Rockwell had donated both paintings to the Berkshire Museum, "Shuffleton's" in 1959 and "Shaftsbury" in 1966.

"Shuffleton's" was sold to the Lucas Museum of Narrative Art and was loaned back to the Norman Rockwell Museum for display last summer. It remains on long-term loan there until further notice while filmmaker and entrepreneur George Lucas' museum remains under construction in Los Angeles. The whereabouts of "Shaftsbury" is unknown.

Peter Rockwell made "immeasurable contributions to Norman Rockwell Museum, including scholarship, programs, and his sculptures on the grounds and in the permanent collection," Norton Moffatt noted. He also wrote "Some Comments from the Boy in a Dining Car," an essay for the museum's first major traveling exhibition of his father's work, "Pictures for the American People."

Peter Rockwell was a strong advocate for his father's art as intended for a worldwide audience, not only Americans. He pointed out that the famed illustrations were even encountered behind courtyard walls in Pakistan, where Peter researched his own book on the unfinished monuments of India.

His resonant, reassuring voice can be heard as narrator of the orientation video for visitors to the Norman Rockwell Museum. Peter appeared frequently on the lecture circuit in the U.S. and abroad, speaking about his father's work.

Many videos and interviews with Peter are available on the museum's YouTube channel.

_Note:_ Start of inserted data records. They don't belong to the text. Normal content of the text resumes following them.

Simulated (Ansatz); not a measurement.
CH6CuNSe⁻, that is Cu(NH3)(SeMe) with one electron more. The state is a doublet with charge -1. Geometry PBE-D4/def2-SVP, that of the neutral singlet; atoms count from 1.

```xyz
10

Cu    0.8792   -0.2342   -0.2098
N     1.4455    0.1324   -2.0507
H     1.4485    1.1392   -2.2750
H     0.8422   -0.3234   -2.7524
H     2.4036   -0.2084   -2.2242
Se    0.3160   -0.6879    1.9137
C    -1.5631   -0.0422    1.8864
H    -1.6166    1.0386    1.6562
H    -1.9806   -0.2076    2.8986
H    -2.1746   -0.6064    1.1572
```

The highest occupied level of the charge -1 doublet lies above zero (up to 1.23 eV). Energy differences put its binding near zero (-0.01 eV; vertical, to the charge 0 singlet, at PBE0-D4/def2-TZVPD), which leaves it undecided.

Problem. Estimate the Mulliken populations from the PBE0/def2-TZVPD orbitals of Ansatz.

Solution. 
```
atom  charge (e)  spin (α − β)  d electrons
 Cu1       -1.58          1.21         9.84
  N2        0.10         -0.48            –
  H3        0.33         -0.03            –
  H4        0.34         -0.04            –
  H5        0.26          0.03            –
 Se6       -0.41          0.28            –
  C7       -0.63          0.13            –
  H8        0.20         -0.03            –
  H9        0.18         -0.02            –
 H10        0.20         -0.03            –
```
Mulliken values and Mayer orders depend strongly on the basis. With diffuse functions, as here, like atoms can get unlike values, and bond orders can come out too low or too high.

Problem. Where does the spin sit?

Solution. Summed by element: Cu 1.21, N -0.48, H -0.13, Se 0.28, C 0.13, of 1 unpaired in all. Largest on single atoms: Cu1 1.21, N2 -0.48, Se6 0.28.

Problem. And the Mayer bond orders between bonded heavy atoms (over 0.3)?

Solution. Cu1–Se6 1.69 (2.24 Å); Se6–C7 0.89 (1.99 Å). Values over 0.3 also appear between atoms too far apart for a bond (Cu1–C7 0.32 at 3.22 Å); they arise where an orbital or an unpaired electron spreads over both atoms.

The largest assemblages of Peter's sculpture is in the permanent collection of the Norman Rockwell Museum, including his climbing acrobats, a massive stone carving named Grendel, and a cherished collection of sculptures he had given to his father. His works are found on the museum grounds, in front of his father's studio and along the walking paths.

In 2009, curated by Stephanie Plunkett, a comprehensive exhibition of the artist's work and career, "The Fantastical Faces of Peter Rockwell: A Sculptor's Retrospective," was organized by the Norman Rockwell Museum. After its initial installation in Stockbridge, it traveled to the Butler Museum in Youngstown, Ohio.

In 2014, the Norman Rockwell Museum brought its major Norman Rockwell exhibition, "American Chronicles," to the Fondazione Roma-Arte-Musei at the Palazzo Cipolla in Rome. There, Peter greeted museum trustees, patrons, staff and officials, providing tours with local insight for many of the travelers.

Last summer, he offered visitors to the Norman Rockwell Museum a tour of his sculptures on the grounds.

As an expert on sculpting techniques, Peter is the author of several rare books on stone carving in Italy and India, including "The Art of Stoneworking," "The Unfinished: Stone Carvers at Work on the Indian Subcontinent" and "The Compleat Marble Sleuth."

His survivors include brothers Jarvis and Thomas, his four children and his grandchildren Peter, Alethea, Mateo and Alaska.